“SAFETY”: India tells smartphone makers to put state-run cyber safety app on new devices.

India has ordered all new smartphones to come pre-loaded with a state-run cybersecurity app, sparking privacy and surveillance concerns.

Under the order – passed last week but made public on Monday – smartphone makers have 90 days to ensure all new devices come with the government’s Sanchar Saathi app, whose “functionalities cannot be disabled or restricted”.

It says this is necessary to help citizens verify the authenticity of a handset and report the suspected misuse of telecom resources.

The move – which comes in one of the world’s largest phone markets, with more than 1.2 billion mobile users – has been criticised by cyber experts, who say it breaches citizens’ right to privacy.

Under the app’s privacy policy, it can make and manage phone calls, send messages, access call and message logs, photos and files as well as the phone’s camera.

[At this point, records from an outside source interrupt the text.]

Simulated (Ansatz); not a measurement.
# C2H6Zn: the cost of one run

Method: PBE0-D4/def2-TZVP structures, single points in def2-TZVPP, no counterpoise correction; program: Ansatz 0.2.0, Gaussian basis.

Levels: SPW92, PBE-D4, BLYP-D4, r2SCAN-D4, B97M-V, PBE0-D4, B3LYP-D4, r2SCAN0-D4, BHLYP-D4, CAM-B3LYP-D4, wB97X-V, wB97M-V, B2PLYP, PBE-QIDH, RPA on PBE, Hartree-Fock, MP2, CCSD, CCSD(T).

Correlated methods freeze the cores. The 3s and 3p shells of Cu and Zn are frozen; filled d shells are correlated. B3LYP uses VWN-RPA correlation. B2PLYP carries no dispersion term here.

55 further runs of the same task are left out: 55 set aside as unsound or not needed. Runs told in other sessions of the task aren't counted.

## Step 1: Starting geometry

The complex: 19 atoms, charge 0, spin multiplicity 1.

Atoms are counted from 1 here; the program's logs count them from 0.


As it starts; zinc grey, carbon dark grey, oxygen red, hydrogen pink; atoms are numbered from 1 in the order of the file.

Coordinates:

“In plain terms, this converts every smartphone sold in India into a vessel for state mandated software that the user cannot meaningfully refuse, control, or remove,” advocacy group Internet Freedom Foundation said in a statement.

That’s bad enough, but then there’s this:

Amid the growing criticism, India’s Minister of Communications Jyotiradtiya Scindia has clarified that mobile phone users will have the option to delete this app if they don’t want to use it.

“This is a completely voluntary and democratic system – users may choose to activate the app and avail its benefits, or if they do not wish to, they can easily delete it from their phone at any time,” he wrote on X.

The minister did not, however, clarify how this would be done if the app’s functions cannot be disabled or restricted.

Simple: He’s lying.

Will Delhi’s mandate crater the market for new phones, or will they figure out how to force the tracking app on existing phones, too?